- The Washington Times - Monday, April 2, 2007

A Prince George’s County judge yesterday postponed further action on county efforts to close nine nightclubs, saying he would let business owners and officials try to reach an agreement on their own.

Six of the clubs will remain open indefinitely, and owners will “work with the police department to develop security plans for each” rather than close their doors permanently, said John Erzen, spokesman for county Executive Jack B. Johnson.

“The hearing [yesterday] was simply to get a continuation on the injunction hearing so the county can sit down with officials from the clubs,” Mr. Erzen said.

County officials shuttered nine businesses over the weekend, saying they were responsible for a large number of police calls for violent crimes.

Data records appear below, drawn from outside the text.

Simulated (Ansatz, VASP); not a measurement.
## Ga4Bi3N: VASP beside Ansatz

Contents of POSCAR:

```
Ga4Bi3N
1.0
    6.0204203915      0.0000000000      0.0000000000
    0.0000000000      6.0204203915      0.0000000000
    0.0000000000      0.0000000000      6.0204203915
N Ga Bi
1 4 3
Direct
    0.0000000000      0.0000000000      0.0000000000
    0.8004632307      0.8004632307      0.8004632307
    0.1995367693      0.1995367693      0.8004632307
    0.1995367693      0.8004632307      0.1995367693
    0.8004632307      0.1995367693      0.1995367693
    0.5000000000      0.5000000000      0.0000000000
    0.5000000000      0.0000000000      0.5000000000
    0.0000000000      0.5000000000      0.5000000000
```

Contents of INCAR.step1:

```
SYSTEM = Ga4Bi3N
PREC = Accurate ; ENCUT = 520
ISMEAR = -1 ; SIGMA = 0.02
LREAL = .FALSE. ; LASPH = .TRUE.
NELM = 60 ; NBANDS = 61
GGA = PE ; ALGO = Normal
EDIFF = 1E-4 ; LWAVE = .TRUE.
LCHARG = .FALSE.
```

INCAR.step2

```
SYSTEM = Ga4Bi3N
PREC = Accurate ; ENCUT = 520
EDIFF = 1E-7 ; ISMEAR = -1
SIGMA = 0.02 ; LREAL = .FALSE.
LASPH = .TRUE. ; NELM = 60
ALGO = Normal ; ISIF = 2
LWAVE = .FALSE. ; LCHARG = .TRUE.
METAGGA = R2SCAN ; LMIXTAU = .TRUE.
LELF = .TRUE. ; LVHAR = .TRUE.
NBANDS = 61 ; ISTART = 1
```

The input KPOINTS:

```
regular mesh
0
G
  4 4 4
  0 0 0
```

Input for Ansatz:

But Circuit Judge Thomas P. Smith granted an injunction to six of the businesses, ruling that the county was not specific enough in its order to close them and did not tell the owners what they could do to become safe.

Mr. Erzen said the county is ready to work with the businesses to reduce crime.

“It’s all about public safety for citizens and residents, and that’s what we’re trying to ensure here,” he said.

He praised the businesses for “stepping up and realizing” the severity of the issue.

His comments reflected a softening of the county’s stance from last week. Mr. Johnson, a Democrat, said at a press conference Friday that “it’s our intent that [the clubs] be closed forever.”

Mr. Johnson said the county has the authority to shutter the clubs with a county law that went into effect in September. The law allows authorities to close a business that “presents an imminent danger and threat to the health, safety and welfare of the public.”

Police counted more than 1,000 calls for service combined at three Hyattsville clubs. Police Chief Melvin C. High said about 20 to 30 officers are assigned to one of the clubs on an average night, which “adversely affects our ability to police the rest of the county.”

The businesses that will be allowed to continue operating are the Crossroads Entertainment Complex in Bladensburg, LePearl in Capitol Heights, Knights of Columbus in Forestville, and Millennium, Cuzco Restaurant and Tick Tock Restaurant and Bar in Hyattsville, according to the county executive’s office.

Lawrence Holzman, an attorney representing LePearl, called the law well-intentioned but “unconstitutional and arbitrary.”

“We think the way that it was carried out was not thought through or undertaken in a sensible way,” he said.

Mr. Holzman also disputed the county’s designation of the nine businesses as “clubs.” About 80 percent of LePearl’s business comes from catering, and the business hosted anniversaries, a sorority breakfast and church services over the weekend, he said.

The three remaining establishments — CFE in Forestville, Classics III Supper Club in Camp Springs and Tradewinds in Clinton — were not part of the injunction and remained closed, although Classics is in negotiations with the county and may reopen soon, Mr. Erzen said.

The case likely will return to court sometime in the summer to check on the progress of the compromise, he said.

“It’s going to take a few months to develop and implement these plans,” he said.